Ah yes, the 800-pound gorilla that you would have to take on rebuilding your credit. Fortunately for you, filing for bankruptcy does not have quite the same social and financial stigma it once did ten, maybe twenty years ago. ‘The purpose of filing is a safety valve,” says Roger M. Whelan, resident scholar of the American Bankruptcy Institute, a nonprofit professional organization. ‘Thank God, the day in which it was like wearing a blazing star on your forehead is over.’
But rebuilding your credit is the double-edged sword of post-bankrupcy life. You have gotten to where you are now because you mismanaged your credit. However, this does not mean that you would have to steer clear from credit from now on. At first, you may have to, because you are given little choice on the matter. But sooner or later, you find that you have to get credit to rebuild your financial life.
So what are the rules? There are no rules; that’s the best part about it. It does not matter how you do it or how fast. The factors can vary widely from the kind of resources you have and the type of bankruptcy you filed for. For instance, if you filed under a Chapter 13 bankruptcy, the bankruptcy will stay in your credit for five to seven years. Whereas, if you filed under Chapter 7, the bankruptcy could stay longer in your credit report say, up to ten years. During that period, it is going to be very, very difficult for you to get credit, let alone work on rebuilding yours from bad to good. And yet, rebuild you must, if you want to get back in the financial game.
Now, if you have a high dollar income, then obviously you are going to have a slightly better edge over the rest. But just slightly. If you managed to hang onto your house, paying your mortgage on time will improve your credit report. But remember that ‘many apartments don’t report to credit bureaus, so those payments will keep a roof over your head but won’t help you rebuild your credit,’ warns John Ulzheimer, business development manager for MyFico.com, a division of Fair Isaac Corp., the company that developed credit scoring.

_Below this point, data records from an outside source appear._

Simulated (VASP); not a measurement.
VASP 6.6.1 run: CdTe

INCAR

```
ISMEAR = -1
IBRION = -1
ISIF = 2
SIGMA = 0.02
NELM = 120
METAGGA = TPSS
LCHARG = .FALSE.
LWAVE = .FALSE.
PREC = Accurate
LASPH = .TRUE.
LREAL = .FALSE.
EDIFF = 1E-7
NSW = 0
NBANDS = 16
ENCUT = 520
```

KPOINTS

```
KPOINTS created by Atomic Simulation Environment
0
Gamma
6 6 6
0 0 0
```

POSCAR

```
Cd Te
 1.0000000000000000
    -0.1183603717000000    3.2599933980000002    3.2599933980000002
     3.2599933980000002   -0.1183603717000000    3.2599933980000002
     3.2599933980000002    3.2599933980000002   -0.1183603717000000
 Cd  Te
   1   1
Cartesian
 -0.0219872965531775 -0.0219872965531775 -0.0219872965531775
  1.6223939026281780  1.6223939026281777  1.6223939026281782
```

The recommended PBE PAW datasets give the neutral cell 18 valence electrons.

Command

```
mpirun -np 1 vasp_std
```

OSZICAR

Ironically enough, while Chapter 7 filers usually have a hard time getting approved for new credit, they are also usually the ones that have a better chance at rebuilding their credit. Henry Sommer, an attorney and author of ‘Consumer Bankruptcy: The Complete Guide to Chapter 7 and Chapter 13 Personal Bankrupcy’ says that ‘while you’re in a Chapter 13 (reorganization), your options are somewhat limited in terms of credit.’ That’s because you cannot really apply for new credit without getting the court’s permission first.
On the other hand, under a Chapter 7, you are given more freedom in that area since all your debts are discharged. The sooner your debts are discharged, the sooner you can get to working on repairing your credit.
Bankruptcy Tips #2: Adopt a Positive Attitude and Show What You have Learned
Experts on bankruptcy insist that attitude and persistence can make a difference on your life after filing for a Chapter 7 or Chapter 13. ‘The consumer who’s going to recover faster is the consumer who jumps back in,’ says Ulzheimer. ‘Financial capacity is one thing,’ says Tahira K. Hira, a professor at Iowa State University who specializes in consumer economics and family finance. ‘Mental or attitudinal capacity is the other thing.’
So being positive can make a whole world of difference. ‘…If you build a savings account, carry no debts and have an emergency fund, you’re saying, ‘Look, I can control my behavior,’ Hira adds. ‘It depends on how good a salesperson you are and how good your behavior has been.’ And, of course, by behavior, she means your financial behavior or how you carry yourself around expenses and financial obligations. ‘Pay your bills on time’ is the name of the game. It is also incidentally the easiest way to show to your lenders that you have learned from your past financial mistake and are making every effort never to fall into that trap again. In short, you’ve got to be a model citizen in terms of financial management. Can you handle it? Of course, you can! And the only rule to follow is this: Shop for lenders.
‘There will be a price attached,’ warns Hira, ‘which is higher interest.’ This gives you all the more reason to be discriminating when choosing lenders. Don’t just jump at the first credit opportunity thrown your way only to find that the interests are punishing. Don’t get hard-balled into paying for high interest rates when you can get virtually the same loan for lower interest. Compare lenders. You are the consumer and you still have the advantage of choice.